Seventeen African countries, including Nigeria, gained their Independence in 1960 from colonialists with high hopes and dreams by those who were handed the mantle of leadership in those countries.

However, one common denominator about these countries is that as of today, they are all not what the citizens expected in terms of development.

The 17 countries that got their Independence in 1960 are Cameroon (January 1), Togo (April 27), Mali (June 20), Madagascar (June 26), Democratic Republic of Congo (June 30), Somalia (July1), Republic of Benin (August 1), Republic of Niger (August 3).

Others are Burkina Faso (August 5), Cote d’Ivoire (August 7), Chad (August 11), Central African Republic (August 13), Republic of Congo Brazzaville (August 15), Gabon (August 17), Senegal (August 20), Nigeria (October 1) and Mauritania (November) 28.

Map of Africa

Shortly after gaining Independence, these countries started facing a myriad of problems including leadership crises culminating in democracy being truncated either through coup d’etat or leaders spending very long times in power.

This has led to economic and social dislocations in those countries, causing the mass of the citizens to bear the brunt of the leadership crisis.

As of today, these countries have very fragile political, economic and social structures in place while the citizens in the countries are battling with poverty, unemployment, lack of basic necessities of life and loss of hope.

The leadership has also continued to amass humongous wealth meant for the development of the countries and for the provisions of basic needs of the people.

In Cameroon for example, President Paul Biya, who has been in power since November 6, 1982, is currently facing separatist crisis from the country’s Anglophone region.

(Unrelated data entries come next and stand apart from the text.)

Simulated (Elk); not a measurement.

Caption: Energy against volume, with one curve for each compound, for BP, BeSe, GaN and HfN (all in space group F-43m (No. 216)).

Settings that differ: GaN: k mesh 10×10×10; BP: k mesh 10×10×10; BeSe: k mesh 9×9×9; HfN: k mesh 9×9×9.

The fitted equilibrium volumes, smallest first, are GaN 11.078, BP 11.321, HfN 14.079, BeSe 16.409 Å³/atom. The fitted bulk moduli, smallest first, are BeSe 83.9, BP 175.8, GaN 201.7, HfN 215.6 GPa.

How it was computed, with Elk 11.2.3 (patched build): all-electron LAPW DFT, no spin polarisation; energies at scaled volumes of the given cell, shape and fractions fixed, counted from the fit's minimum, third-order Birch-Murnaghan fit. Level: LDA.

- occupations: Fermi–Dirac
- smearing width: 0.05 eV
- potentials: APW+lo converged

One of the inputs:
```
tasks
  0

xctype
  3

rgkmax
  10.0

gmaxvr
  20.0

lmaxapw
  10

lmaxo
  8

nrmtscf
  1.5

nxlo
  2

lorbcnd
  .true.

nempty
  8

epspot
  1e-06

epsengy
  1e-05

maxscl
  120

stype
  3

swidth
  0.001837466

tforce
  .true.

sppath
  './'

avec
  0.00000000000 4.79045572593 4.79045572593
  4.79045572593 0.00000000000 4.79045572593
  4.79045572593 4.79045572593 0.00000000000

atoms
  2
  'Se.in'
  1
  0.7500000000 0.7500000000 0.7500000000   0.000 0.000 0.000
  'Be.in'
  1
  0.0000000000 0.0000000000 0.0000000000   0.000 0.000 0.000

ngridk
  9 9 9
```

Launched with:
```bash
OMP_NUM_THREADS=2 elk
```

This, it was gathered, emerged from legal and education grievances in 2016 and has escalated into a secessionist political conflict that is threatening the unity of the country.


Flag of Cameroon.

In Chad, another neighbour of Nigeria, there were at least three civil wars that had taken place and the military junta used the opportunity of one of the wars to take over the control of government. Since then, there has not been peace in the country.

On April 20, 2021, the country’s president, Idris Derby, died from wounds he sustained after he was shot dead at the war front while he was at the battlefront fighting against some rebels in the northern part of the country.

Democratic Republic of Congo has also not known peace since it became independent when it was known as Zaire. A combination of political and economic crises threw the country into turmoil.

A man, Mobutu Sese Seko, seized power from Joseph Kasa-Vubu in a 1965 coup d’etat and ruled for 32 years before being ousted in a rebellion in 1997.

Following Mobutu’s departure, a rebel leader, Laurent Kabila, assumed the presidency and changed the country’s name from Zaire to Democratic Republic of Congo.

Kabila was later shot dead on January 18, 2001 by one of his bodyguards at the presidential palace in Kinshasa, the country’s capital.

(Flag of the Democratic Republic of Congo).

In Burkina Faso, the situation in the country has been a conflict between one rebel group or another. In January 1983, for example, the leader of a leftist group, Captain Thomas Sankara, was appointed prime minister.

He was however arrested and efforts to free him, which was led by Captain Blaise Compaore, resulted in a coup d’etat on August 4, 1983. The coup brought Sankara to power and he changed the name of the country from Upper Volta to Burkina Faso.

On October 15, 1987, Sankara was assassinated in a coup which brought Compaore to power. Just on Friday, September 30, there was a mutiny carried out by some soldiers at the presidential palace in the country.

Nigeria has also not had it good since it became independent in 1960. A combination of political, economic and social crises had stunted the expected growth and development in the country.

Just six years after independence, the political system was truncated by a military coup which lasted for some time and stunted the growth of a country touted to be flowing with milk and honey.

For 13 years, from 1966 to 1979, Nigeria was under military rule. After just four years of civilian government, from 1979 to 1983, the military again took over and ruled the country for another 15 years, from 1984 to 1999 before the return of democracy till today.

(Flag of Nigeria).

However, things are not easy for the country as a combination of mismanagement, corruption, lack of foresight has made the country to be in comatose.

Many of its citizens wallow in extreme poverty caused by unemployment, inability to provide the basic necessities of life, among others.

These developments are also the same situations citizens of the other countries are facing over the lack of foresight, leadership problems and other crises that some of the leaders have plunged the countries into.